Train a model with the Azure Machine Learning Designer

Azure Machine Learning Designer provides a drag and drop interface with which you can define a workflow. You can create a workflow to train a model, testing and comparing multiple algorithms with ease.

In this exercise, you’ll use the Designer to quickly train and compare two classification algorithms.

Before you start

You’ll need an Azure subscription in which you have administrative-level access.

Provision an Azure Machine Learning workspace

An Azure Machine Learning workspace provides a central place for managing all resources and assets you need to train and manage your models. You can interact with the Azure Machine Learning workspace through the studio, Python SDK, and Azure CLI.

You’ll use a Shell script which uses the Azure CLI to provision the workspace and necessary resources. Next, you’ll use the Designer in the Azure Machine Learning studio to train and compare models.

Create the workspace and compute cluster

To create the Azure Machine Learning workspace and a compute cluster, you’ll use the Azure CLI. All necessary commands are grouped in a Shell script for you to execute.

  1. In a browser, open the Azure portal at https://portal.azure.com/, signing in with your Microsoft account.
  2. Select the [>_] (Cloud Shell) button at the top of the page to the right of the search box. This opens a Cloud Shell pane at the bottom of the portal.
  3. Select Bash if asked. The first time you open the cloud shell, you will be asked to choose the type of shell you want to use (Bash or PowerShell).
  4. Check that the correct subscription is specified and that No storage account required is selected. Select Apply.
  5. In the terminal, enter the following commands to clone this repo:

     rm -r azure-ml-labs -f
     git clone https://github.com/MicrosoftLearning/mslearn-azure-ml.git azure-ml-labs
    

    Use SHIFT + INSERT to paste your copied code into the Cloud Shell.

  6. After the repo has been cloned, enter the following commands to change to the folder for this lab and run the setup.sh script it contains:

     cd azure-ml-labs/Labs/05
     ./setup.sh
    

    Ignore any (error) messages that say that the extensions were not installed.

  7. Wait for the script to complete - this typically takes around 5-10 minutes.

Configure a new pipeline

When you’ve created the workspace and necessary compute cluster, you can open the Azure Machine Learning studio and create a training pipeline with the Designer.
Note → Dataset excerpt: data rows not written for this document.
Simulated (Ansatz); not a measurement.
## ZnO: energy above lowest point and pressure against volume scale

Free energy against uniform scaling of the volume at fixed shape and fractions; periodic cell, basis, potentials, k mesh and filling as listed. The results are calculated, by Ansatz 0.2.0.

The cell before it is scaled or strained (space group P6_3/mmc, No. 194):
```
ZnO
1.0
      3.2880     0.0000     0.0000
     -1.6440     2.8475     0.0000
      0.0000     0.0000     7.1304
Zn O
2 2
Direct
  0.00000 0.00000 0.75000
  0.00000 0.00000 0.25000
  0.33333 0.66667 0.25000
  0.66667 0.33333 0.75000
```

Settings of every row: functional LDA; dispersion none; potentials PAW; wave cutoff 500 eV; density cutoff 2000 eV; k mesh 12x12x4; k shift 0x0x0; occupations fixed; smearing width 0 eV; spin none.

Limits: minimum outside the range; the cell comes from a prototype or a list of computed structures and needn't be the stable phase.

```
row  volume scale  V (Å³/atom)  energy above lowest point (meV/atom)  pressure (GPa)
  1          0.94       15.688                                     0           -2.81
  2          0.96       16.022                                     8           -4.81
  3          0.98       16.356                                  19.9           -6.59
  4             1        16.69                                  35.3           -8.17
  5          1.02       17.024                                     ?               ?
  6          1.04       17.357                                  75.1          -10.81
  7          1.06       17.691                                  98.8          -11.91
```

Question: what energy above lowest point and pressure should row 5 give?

  1. In the Azure portal, navigate to the Azure Machine Learning workspace named mlw-dp100-….
  2. Select the Azure Machine Learning workspace, and in its Overview page, select Launch studio. Another tab will open in your browser to open the Azure Machine Learning studio.
  3. Close any pop-ups that appear in the studio.
  4. Within the Azure Machine Learning studio, navigate to the Compute page and verify that the compute cluster you created in the previous section exist. The cluster should be idle and have 0 nodes running.
  5. Navigate to the Designer page.
  6. Select the Custom tab at the top of the page.
  7. Create a new empty pipeline using custom components.
  8. Change the default pipeline name (Pipeline-Created-on-date) to Train-Diabetes-Classifier by selecting the pencil icon on its right.

Create a new pipeline

To train a model, you’ll need data. You can use any data stored in a datastore or use a publicly accessible URL.

  1. In the left menu, select the Data tab.
  2. Drag and drop the diabetes-folder component to the canvas.

    Now that you have your data, you can continue by creating a pipeline using custom components that already exist within the workspace (were created for you during setup).

  3. In the left menu, select the Components tab.
  4. Drag and drop the Remove Empty Rows component on to the canvas, below the diabetes-folder.
  5. Connect the output of the data to the input of the new component.
  6. Drag and drop the Normalize Numerical Columns component on to the canvas, below the Remove Empty Rows.
  7. Connect the output of the previous component to the input of the new component.
  8. Drag and drop the Train a Decision Tree Classifier Model component on to the canvas, below the Normalize Numerical Columns.
  9. Connect the output of the previous component to the input of the new component.
  10. Select Configure & Submit and in the Set up pipeline job page create a new experiment and name it diabetes-designer-pipeline, then select Next.
  11. On the Inputs & Outputs make no changes and select Next.
  12. On the Runtime settings select Compute Cluster, and under the Select Azure ML compute cluster select your aml-cluster.
  13. Select Review + Submit and then select Submit to start the pipeline run.
  14. You can check the status of the run by going to the Pipelines page and selecting the Train-Diabetes-Classifier pipeline.
  15. Wait until all components have successfully completed.

    Submitting the job will initialize the compute cluster. As the compute cluster was idle up until now, it may take some time for the cluster to resize to more than 0 nodes. Once the cluster has resized, it will automatically start running the pipeline.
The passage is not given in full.